Tuesday, November 17, 2009
everyready day
the bunny reference, for the fun of it, is the battery, not the sexuality, alas, but the fingers just keep going and going and going (which could be useful if it was a sexual reference, come to think of it (who's snickering?... candy, that is), but sigh and all, or giggle, if you must, the brain nods off a few minutes and wakes up finding the figers tapping keys and wonders what in the world (or out, for that matter) the figers are doing and the eyes look up and vaguely see words, mostly, on the screen so the mouse is moved over to the publish post button and...
where did this year go?
i mean, thereally! where does the time fly off to cuz it seems like it went by so fast and lately it seems like life is zooming by so fast when i wake up and look around and find myself alone again, naturally or unnaturally, running the race (rat, mouse, ardvaark, whatever) from work to play to sleep (ever so briefly) and back round and round and round this bipolar loop (though sometimes it seems more monotonous than bipolar, it's mostly an amazing roller coaster ride and as fatigued and rushed as it is, i so prefer roller coasters to monotony)... yeah, i'll say it...
wasn't it a famous often forgotten early usa hero who first said, give me bipolar or give me death! cuz our founding fathers knew that life, especially the emotional/psychological life of an intelligent aware human being, is a roller coaster of ups, downs, and spin arounds and while the sudden rises and falls may be frightening those who fear roller coasters (or their own emotions, for that matter), they are the most exciting part of life's ride for me...

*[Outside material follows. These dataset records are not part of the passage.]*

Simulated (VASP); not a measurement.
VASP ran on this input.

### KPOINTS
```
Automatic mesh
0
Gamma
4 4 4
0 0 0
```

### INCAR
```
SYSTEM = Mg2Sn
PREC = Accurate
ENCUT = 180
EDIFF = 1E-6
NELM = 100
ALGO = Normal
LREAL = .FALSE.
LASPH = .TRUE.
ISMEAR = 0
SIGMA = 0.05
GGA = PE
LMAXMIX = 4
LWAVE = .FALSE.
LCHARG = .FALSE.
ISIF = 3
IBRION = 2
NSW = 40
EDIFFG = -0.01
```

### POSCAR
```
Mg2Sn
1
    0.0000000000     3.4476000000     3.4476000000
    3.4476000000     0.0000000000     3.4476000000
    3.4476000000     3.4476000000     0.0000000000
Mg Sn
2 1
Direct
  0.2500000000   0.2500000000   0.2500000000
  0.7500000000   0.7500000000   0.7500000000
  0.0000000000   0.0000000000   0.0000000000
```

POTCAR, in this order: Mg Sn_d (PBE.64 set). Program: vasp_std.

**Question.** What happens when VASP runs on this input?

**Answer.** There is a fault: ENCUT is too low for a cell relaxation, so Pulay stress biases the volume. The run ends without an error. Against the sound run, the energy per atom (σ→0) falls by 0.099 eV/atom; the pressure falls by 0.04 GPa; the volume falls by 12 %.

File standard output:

loving it, mostly, even the nodding off :)
Monday, November 16, 2009
what would you do if i sang out of tune?
i think about that song every time i see those two babies advertising whatever they advertise... is it etrade?... i have an etrade account,actually, and i wasted money opening it cuz i opened it years ago and forgot about it and somehow missed the fine print that says they charge something like $40 each quarter if you don't use it and since i haven't used it they've been debiting $40 for years and somehow the stocks i bought are gone (did they sell them to pay for the inactive account?) so i think etrade sucks just like the rest of corporate america cuz what is missing is actual caring about people and anything, animal, vegetable, mineral, corporate entity, government, species, god, anything that exists without an active actualized caring just plain sucks (sometimes not so plain)...
but there's a whole deeper profound path that this entry could have taken, but the absence of active actualized caring leaves me crossed up between cavelier snirks and crunchy distain (maybe that is why the typo snirk popped up, aye?) cuz whatever, and all that...
if it takes forever...
Sunday, November 15, 2009
did i say happy birthday?
two of the most important people in this life as i've known it were born on the same day and not just date, but day and not just day, but year, that is, they were both coming out of their mother at the same time...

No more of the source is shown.